SHUTTER ISLAND (Martin Scorsese). 137 minutes. Opens Friday (February 19). For venues, trailers and times, see Movies. Rating: NN


Shutter Island is to The Departed as Cape Fear was to Goodfellas – a chance for Martin Scorsese to kick back with a simple genre exercise after an ambitious large-scale project.[rssbreak]

But he’s Martin Scorsese, so he can’t help but overdo it. What starts out as a straight-up adaptation of Dennis Lehane’s period thriller mutates into an overwrought mashup of Oliver Stone, David Lynch, half a dozen Italian splatter movies and one of the Silent Hill video games. I can’t remember the last time I saw blood so bright, or whites so vividly over-saturated – oh, wait, it was Lynch’s Mulholland Drive.

The premise is pure pulp simplicity. Leonardo DiCaprio’s troubled investigator arrives at an isolated asylum circa 1954 to look for a missing inmate, only to become ensnared in the institution’s ambient madness. But from the first frames, it’s clear that something else is up – DiCaprio’s a sweaty, nervous mess, tormented by vivid flashbacks to the liberation of Dachau and the death of his wife (Michelle Williams) after the war.

As the movie plows forward, shuffling DiCaprio and sidekick Mark Ruffalo through a series of encounters with the facility’s inmates and staff, Scorsese doesn’t miss a single flourish, turning Shutter Island’s sound design and editorial structure into essential storytelling elements.

The director delights in his unfettered access to character actors, finding room for Ted Levine, Jackie Earle Haley, Emily Mortimer, Elias Koteas, John Carroll Lynch and Patricia Clarkson, among others, and key roles for Ben Kingsley and Max Von Sydow as sinister psychologists. Everyone is perfectly on point, the better to support DiCaprio’s increasingly unhinged hero.
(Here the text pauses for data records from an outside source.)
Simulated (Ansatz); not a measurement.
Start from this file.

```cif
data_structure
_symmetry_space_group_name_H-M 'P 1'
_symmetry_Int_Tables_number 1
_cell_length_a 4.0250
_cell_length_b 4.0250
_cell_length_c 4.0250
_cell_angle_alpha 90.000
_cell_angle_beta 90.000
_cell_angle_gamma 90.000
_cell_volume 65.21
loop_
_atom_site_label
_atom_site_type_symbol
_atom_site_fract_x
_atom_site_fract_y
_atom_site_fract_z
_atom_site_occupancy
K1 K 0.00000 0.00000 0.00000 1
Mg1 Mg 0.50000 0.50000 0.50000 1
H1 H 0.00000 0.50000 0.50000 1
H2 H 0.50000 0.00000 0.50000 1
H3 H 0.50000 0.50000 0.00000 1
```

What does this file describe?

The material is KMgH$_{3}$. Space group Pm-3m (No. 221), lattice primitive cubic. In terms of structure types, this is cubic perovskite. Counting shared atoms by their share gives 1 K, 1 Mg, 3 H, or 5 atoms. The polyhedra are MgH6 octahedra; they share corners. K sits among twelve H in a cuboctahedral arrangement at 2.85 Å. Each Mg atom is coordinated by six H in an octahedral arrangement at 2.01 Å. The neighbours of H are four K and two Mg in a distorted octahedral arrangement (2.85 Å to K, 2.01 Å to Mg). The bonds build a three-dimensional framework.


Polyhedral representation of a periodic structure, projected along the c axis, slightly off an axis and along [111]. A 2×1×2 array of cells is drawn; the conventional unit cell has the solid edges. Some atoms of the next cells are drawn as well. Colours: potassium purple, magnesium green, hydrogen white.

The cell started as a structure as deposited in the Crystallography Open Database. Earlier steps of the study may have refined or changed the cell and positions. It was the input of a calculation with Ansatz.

There’s just one problem: Scorsese’s trying to make a contemporary version of the moody thrillers of his boyhood – films by the likes of Val Lewton and Jacques Tourneur, who used suggestion and symbolism to convey twisted emotional struggles. But those movies were a lot simpler and a lot shorter, and he’s grown used to long, convoluted narratives.

At two and a quarter hours, Shutter Island strolls when it should sprint. You can admire its construction, but always from the outside you’re never locked inside it the way it wants you to be.